Exercise 6.1

Q1. In the given figure, lines AB and CD intersect at O. If ∠AOC + ∠BOE = 70° and ∠BOD = 40°, find ∠BOE and reflex ∠COE.

Given: Lines AB and CD intersect at O.  

To find: ∠BOE and reflex ∠COE

Solution: ∠AOC = ∠BOD = 40° (Vertically opposite angles)

But ∠AOC + ∠BOE = 70° (Given)

∴ ∠BOE = 70° – 40°

= 30° Ans.

Now, ∠AOC + ∠COE + ∠BOE = 180° (AB is a straight line)

∴ 40° + ∠COE + 30° = 180°

⇒ 70° + ∠COE = 180°

⇒ ∠COE = 180° – 70°

⇒ ∠COE = 110°

∴ Reflex ∠COE = 360° – 110° = 250° Ans.

Q2. In the given figure, lines XY and MN intersect at O. If ∠POY = 90° and a:b = 2:3, find c.

Given: Lines XY and MN intersect at O. ∠POY = 90° and a:b = 2:3.

To find: c

Solution: Let a = 2x and b = 3x

∠POY = 90° (Given)

∴ ∠POX = 90° (Linear pair)

⇒ a + b = 90°

⇒ 2x + 3x = 90°

⇒ 5x = 90°

⇒ x = 18°

∴ a = 2x = 36° and b = 3x = 54°

Now, b + c = 180° (Linear pair)

⇒ 54° + c = 180°

⇒ c = 180° – 54°

⇒ c = 126° Ans.

Q3. In the given figure, if ∠PQR = ∠PRQ, then prove that ∠PQS = ∠PRT.

Given: ∠PQR = ∠PRQ

To prove: ∠PQS = ∠PRT

Proof: ∠PQS + ∠PQR = 180° (1) (Linear pair)

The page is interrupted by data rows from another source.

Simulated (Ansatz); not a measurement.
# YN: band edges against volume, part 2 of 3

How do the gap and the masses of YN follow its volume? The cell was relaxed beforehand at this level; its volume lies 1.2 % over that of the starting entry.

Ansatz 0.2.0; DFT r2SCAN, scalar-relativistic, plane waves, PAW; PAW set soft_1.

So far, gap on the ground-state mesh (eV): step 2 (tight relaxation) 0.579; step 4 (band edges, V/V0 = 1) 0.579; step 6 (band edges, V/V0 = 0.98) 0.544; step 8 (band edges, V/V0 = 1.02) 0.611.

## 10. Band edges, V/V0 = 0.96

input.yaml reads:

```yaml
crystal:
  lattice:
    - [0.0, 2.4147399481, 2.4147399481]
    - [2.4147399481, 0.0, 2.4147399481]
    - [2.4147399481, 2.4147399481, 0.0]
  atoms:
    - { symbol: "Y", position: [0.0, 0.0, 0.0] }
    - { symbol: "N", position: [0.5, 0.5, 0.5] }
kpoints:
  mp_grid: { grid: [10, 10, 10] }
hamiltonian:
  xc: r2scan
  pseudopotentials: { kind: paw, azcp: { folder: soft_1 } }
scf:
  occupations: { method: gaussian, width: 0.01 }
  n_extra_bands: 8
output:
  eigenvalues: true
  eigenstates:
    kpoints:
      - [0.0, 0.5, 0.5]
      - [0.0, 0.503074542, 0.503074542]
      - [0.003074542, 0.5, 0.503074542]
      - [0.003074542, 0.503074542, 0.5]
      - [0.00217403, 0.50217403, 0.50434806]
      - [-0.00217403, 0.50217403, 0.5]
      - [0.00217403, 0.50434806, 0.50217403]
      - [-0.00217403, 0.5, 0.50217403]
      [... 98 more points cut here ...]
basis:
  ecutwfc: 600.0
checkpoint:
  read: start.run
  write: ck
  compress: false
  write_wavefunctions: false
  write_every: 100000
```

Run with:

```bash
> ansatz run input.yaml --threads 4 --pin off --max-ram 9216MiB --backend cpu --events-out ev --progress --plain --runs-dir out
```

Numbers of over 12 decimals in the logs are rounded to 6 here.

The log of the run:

∠PRT + ∠PRQ = 180° (2) (Linear pair)

From (1) and (2), we get

∠PQS + ∠PQR = ∠PRT + ∠PRQ

But ∠PQR = ∠PRQ (Given)

∴ ∠PQS = ∠PRT 

Q4. In the given figure, if x + y = w + z, then prove that AOB is a line.

Given: x + y = w + z

To prove: AOB is a line

Proof: x + y + z + w = 360° (Complete angle)

But x + y = w + z (Given)

∴ x + y + x + y = 360°

⇒ 2x + 2y = 360°

⇒ 2 (x + y) = 360°

⇒ x + y = 180°

∴ AOB is a line

Q5. In the given figure, POQ is a line. Ray OR is perpendicular to line PQ. OS is another ray lying between rays OP and OR. Prove that ∠ROS = ½ (∠QOS – ∠POS).

Given: POQ is a line. Ray OR line PQ. OS is another ray lying between rays OP and OR.

To prove: ∠ROS = ½ (∠QOS – ∠POS)

Proof: OR ⊥ PQ (Given)

∴∠POR = 90°

∠POS + ∠ROS = 90° (1)

and ∠POS + ∠QOS = 180° [Linear pair]

⇒ (∠POS + ∠QOS)/2 = 180°/2

⇒ ½ ∠POS + ½ ∠QOS = 90° (2)

From (1) and (2), we get

∠POS + ∠ROS = ½ ∠POS + ½ ∠QOS

⇒ ∠ROS = ½ ∠POS + ½ ∠QOS – ∠POS

⇒ ∠ROS = ½ ∠QOS – ½ ∠POS

⇒ ∠ROS = ½ (∠QOS – ∠POS)

Q6. It is given that ∠XYZ = 64° and XY is produced to point P. Draw a figure from the given information. If ray YQ bisects ∠ZYP, find ∠XYQ and reflex ∠QYP.

Given: ∠XYZ = 64° and XY is produced to point P. Ray YQ bisects ∠ZYP.

To find: ∠XYQ and reflex ∠QYP

Solution: ∠XYZ + ∠ZYP = 180° (Linear pair)

∴ ∠ZYP = 180° – ∠XYZ = 180° – 64° = 116°

∠ZYQ = ½ ∠ZYP = ½ (116°) = 58°

∠XYQ = ∠XYZ + ∠ZYQ = 64° + 58° = 122° Ans.

∠QYP = ∠ZYQ = 58°

∴ Reflex ∠QYP = 360° – 58° = 302° Ans.